11.03.2011

Someone Tell Me What I'm looking at here...



So, here we are.

There's "someone" killing coeds at an Oklahoma University. They are removing parts of the body in a rather sloppy fashion. The sheriff discovers, with the help of his interesting-looking daughter, that this all may relate to the Cult of Caninus. Small amulets with dog's heads engraved on them are tipping our heroes off. A farm couple complain of noises and lights on their land. Could it be the cultists? Could some of the town's most prominent citizens be involved? Could the sheriff's daughter be next?

The answers are probably, I think so and no. (To me, it was pretty obvious that this was being done by a cult made up of prominent citizens (doctor, dean, etc.) but we only see the cult in a hallucination the sheriff has. So, it may just be a rogue killer.)

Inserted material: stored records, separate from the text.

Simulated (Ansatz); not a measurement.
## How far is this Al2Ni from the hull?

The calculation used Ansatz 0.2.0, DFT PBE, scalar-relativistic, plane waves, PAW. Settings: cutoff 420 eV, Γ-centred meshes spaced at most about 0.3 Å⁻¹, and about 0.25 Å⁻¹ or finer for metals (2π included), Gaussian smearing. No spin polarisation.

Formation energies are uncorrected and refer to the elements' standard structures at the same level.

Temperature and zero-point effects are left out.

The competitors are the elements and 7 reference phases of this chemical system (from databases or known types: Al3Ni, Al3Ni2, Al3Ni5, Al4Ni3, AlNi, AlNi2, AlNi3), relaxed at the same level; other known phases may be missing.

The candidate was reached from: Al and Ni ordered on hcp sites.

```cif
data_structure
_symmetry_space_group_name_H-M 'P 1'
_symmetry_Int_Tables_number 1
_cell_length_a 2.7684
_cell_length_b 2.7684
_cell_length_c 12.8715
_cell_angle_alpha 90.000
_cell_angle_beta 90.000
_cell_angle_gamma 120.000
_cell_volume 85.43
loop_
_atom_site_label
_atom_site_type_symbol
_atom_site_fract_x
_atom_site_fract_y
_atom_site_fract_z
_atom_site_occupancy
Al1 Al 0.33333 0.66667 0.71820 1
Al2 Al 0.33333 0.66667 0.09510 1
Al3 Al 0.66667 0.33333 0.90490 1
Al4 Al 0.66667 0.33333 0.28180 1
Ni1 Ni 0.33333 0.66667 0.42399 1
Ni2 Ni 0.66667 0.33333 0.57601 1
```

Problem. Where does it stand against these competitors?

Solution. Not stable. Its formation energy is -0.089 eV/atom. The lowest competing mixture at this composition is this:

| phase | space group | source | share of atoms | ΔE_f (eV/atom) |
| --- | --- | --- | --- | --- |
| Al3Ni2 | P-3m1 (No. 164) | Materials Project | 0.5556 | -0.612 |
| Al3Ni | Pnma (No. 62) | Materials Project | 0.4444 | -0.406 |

Well, now that I've answered those questions and given you the rundown, you don't need to see the movie. Trust me. 85 minutes could be better spent elsewhere. I can tell you the ending if you write to me c/o the Paper. Please, I beseech you.

Let's just start here: I wanted to love Blood Cult. Popcorn, chocolate covered macadamia nuts and a hefty Diet Cola. Ready to love... and then the movie started... It looks like something my Uncle J.P. would've shot with the family video camera. I don't even think this is supposed to be showing at the Rialto. This looks like a home video with credits and gore! Looks bad, sounds bad. Thank God I brought my hat with me so I had something to throw up in.

OK. Some of these films look bad, really bad. But, it is really a film when my Gramma (or even Gennifer's LaLa Manana) could have shot it and she's 93-years-old?! (Her visionary days are long behind her.) Come on! I think this is a rip off! I'm sorry. I should try and stay somewhat cool. But, come on.

New paragraph. Boy, that daughter sure is odd looking, isn't she? And, her boyfriend is really... what's his point? He does nothing but take up space. Why introduce him at all except to kill him? (Well, I suppose that's as valid a reason as any but it spreads my cheese.) Oh, that sheriff is bad enough but these two clowns! Oy!

It's strange. I just watched the movie and most of it has already left my mind. Killing on a farm, the sheriff, the couple, the dean, the doctor, the hallucination. Who puts the drug in the sheriff's drink? (I can see it's a waitress. Who is she? Part of the Caninus cult? Or... do I care?) The Sheriff takes an incredibly long period of time going over the exact same series of facts. Why? And, why in the name of Jesus, don't they get the coeds (that means the "women", right?) off the campus? Oh Lord. Why, if you were a coed, would you stay on the campus? Unless, of course, this all has something to do with the Cult of Caninus. Then... all bets are off...

Sigh.

I don't know, folks. I don't see it. I don't see the point. I just see 85 minutes of my life gone. POOF! vanished... I can't believe they show movies like this. I can't believe they pay me to watch movies like this. Oh my... OK.

Deep breath. here we are now.

Movies! What are they up to now? Can I get a round of applause for movies?